# Thread: Implicit Derivatives?

1. ## Implicit Derivatives?

I was wondering how this involves using implicit differentiation?

v = v(t)
a= a(t)
v=sqrt(8s+16)

since v(t) = sqrt(8s+16) do i have to use implicit differentiation? How would finding it help me show that acceleration is constant?

Also, for Part C, do i just graph v(t) = sqrt(8s+16)

I'm lost in how i can use implicit differentiation to solve this.

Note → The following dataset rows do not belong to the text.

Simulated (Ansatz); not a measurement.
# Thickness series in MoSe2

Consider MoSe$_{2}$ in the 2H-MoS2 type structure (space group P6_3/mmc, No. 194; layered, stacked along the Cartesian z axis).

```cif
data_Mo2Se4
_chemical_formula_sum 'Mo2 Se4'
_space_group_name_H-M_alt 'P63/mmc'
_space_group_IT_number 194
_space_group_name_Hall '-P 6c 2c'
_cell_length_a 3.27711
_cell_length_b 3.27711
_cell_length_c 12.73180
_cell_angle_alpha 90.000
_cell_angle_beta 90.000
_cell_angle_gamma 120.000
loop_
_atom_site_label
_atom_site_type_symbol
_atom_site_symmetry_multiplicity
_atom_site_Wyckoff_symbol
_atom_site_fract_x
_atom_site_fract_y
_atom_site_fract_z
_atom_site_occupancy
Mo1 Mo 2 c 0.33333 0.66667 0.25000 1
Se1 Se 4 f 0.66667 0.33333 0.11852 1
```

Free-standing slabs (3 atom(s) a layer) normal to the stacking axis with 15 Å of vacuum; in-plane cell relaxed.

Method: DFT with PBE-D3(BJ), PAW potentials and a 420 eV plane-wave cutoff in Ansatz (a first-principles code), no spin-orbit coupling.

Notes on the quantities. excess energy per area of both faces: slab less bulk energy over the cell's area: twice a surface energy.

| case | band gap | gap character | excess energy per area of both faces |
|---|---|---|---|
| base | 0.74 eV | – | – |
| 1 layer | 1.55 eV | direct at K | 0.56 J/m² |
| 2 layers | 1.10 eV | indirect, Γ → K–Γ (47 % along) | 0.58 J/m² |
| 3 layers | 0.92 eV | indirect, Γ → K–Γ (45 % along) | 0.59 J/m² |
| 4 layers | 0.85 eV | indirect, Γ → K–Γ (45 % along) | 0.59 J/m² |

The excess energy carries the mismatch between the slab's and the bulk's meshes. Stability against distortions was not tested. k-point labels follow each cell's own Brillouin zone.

Snapshot: https://imgur.com/a/9Cs9q

2. ## Re: Implicit Derivatives?

What is the question? You define the functions v and a but don't say what it is you want to do with them! And you say "Also, for Part C, do i just graph v(t) = sqrt(8s+16)" but don't say what "part C" says! How could we possibly say know what you are to do if we don't know what the question is?

3. ## Re: Implicit Derivatives?

(a) $a=\dfrac{dv}{dt} = \dfrac{d}{dt}\bigg[v=\sqrt{8s+16}\bigg] = \dfrac{4}{\sqrt{8s+16}} \cdot \dfrac{ds}{dt} = \dfrac{4}{\sqrt{8s+16}} \cdot \sqrt{8s+16} = 4$

(b) you have $v$ as a function of $s$ ... do the graph

(c) $a=4 \implies v = 4t+C$. $s(0) = 6 \implies v(0) = 8 \implies v = ?$ ... then graph $v$ as a function of time.

4. ## Re: Implicit Derivatives?

i can use this as v as a function of s ? --> v(s) = sqrt(8s+16)

and then for the v as function of t ? How do you know that it's linear?

5. ## Re: Implicit Derivatives?

Originally Posted by lc99
i can use this as v as a function of s ? --> v(s) = sqrt(8s+16)
yes

and then for the v as function of t ? How do you know that it's linear?
because acceleration is a constant

6. ## Re: Implicit Derivatives?

Oh my goodness, thanks so much. It seems obvious but not to me! It makes sense now. Thanks!